There were ten feet of snow on the level in Sierra Valley and twenty five feet of snow on the Yuba Pass, which was not opened until July 4th of that year. There was a snow slide to the river, filling it 200-300 feet deep with snow. It took three houses and killed three people. That winter a Chinaman froze to death in La Porte and they had to dig through thirty-five feet of snow to bury him. The snow was forty two feet deep in the streets of the town. In April of 1890, two Sierra Valley ranchers, Frank Humphrey and C.G. Church drove cattle from Sierraville to Johnsville by the regular route through Mohawk Valley. They found fifteen feet of snow in the streets of the town and drove their cattle right over the roofs of the buildings to the slaughter house below town. The snow was tunneled under from house to house with steps leading down from the top of the snow. When one of the steers tumbled through into the alley below, he had to be killed so he could be removed. It was quite customary in the old days in those mountain towns, if anyone died during the winter, to make no attempt to bury him until spring.
C.G. Church of Sattley, born 1863 in Sierra Valley and died there in 1944, talks about the big winter of ‘89 and ‘90 in articles he wrote in his seventies.
In part, he writes, “I had come home to Sattley in November with my ox team and Ruffle Foules, my brother-in-law run a six horse team to Sierra City and Downieville, hauling hay and grain.

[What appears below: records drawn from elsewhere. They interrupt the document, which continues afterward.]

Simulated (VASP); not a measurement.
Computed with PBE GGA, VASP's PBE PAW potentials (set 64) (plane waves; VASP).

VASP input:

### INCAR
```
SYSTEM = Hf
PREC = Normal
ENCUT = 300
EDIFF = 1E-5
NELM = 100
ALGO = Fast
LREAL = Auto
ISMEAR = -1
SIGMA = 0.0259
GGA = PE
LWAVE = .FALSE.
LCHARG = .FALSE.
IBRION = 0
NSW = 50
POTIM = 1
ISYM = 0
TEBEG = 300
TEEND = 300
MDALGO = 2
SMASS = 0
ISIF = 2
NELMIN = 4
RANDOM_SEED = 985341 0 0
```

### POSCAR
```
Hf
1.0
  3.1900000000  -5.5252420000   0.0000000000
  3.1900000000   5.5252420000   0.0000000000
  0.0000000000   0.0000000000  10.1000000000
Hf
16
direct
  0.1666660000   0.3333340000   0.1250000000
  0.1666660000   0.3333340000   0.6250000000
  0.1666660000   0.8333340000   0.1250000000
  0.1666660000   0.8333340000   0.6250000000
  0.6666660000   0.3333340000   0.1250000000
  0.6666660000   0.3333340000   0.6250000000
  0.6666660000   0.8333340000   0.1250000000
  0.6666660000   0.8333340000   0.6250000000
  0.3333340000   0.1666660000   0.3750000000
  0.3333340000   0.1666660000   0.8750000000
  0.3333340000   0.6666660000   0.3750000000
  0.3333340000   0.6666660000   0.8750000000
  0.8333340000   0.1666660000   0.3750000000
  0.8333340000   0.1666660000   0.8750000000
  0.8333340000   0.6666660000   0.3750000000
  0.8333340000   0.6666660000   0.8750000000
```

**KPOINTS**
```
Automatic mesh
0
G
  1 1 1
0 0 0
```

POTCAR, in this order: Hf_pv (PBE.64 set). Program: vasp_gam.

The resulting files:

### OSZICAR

“We loaded about seven ton of hay and it began to blow and snow. I pulled the front wagon to the top of the summit and next morning there was ten inches of snow at Sattley. We got to the summit and there was over two feet of snow but we had to go on down hill to Clark Station where there was three feet of snow and next morning, you could not see the lead team. The snow was four feet deep. Mr. Ed Freeman and two sons, Willie and Eddie with 25 head of beef and 3 head of extra snow horses used Old John on the lead and managed to get through to Sierra City that night. Freeman went on to Downieville with part of the drive while the boys got as far as Clark’s Station with those horses which stayed there two months and if we’d not unloaded the hay those horses would have starved. When that storm ceased there was ten feet of snow on the summit.
“In February I moved my work cattle to the George Humphrey ranch four miles below Sattley. During this month six feet of snow fell and we had a terrible time feeding the cattle. The last of March we broke trail over the McNair summit via where Calpine is now into Mohawk Valley taking eight days. We went on skis. The cattle had to go single file very slow.
“Mr. O.B. Dolley, uncle of Fred of Sierraville had a store at Johnsville and you had to go down seventeen snow steps to get in his store. There was over 20 feet of snow on the Pass; 10 feet at Sattley. A good snow shoe horse was worth money those days.
“Mr. Bill Copren, father of former Assessor Bill Copren operated an eight horse freight service from Truckee to Sierra City. On the Fourth of July he hauled the first wagon over the summit. In spring or summer of 1890 they had to grade a snow road over what they called the Sardine Bridge at Sardine Creek. Southern Pacific Railroad was blocked for two weeks and they had to bring the first Rotary Plow from Rocky Mountain. During this period Sierra City and Downieville were a month without fresh beef.”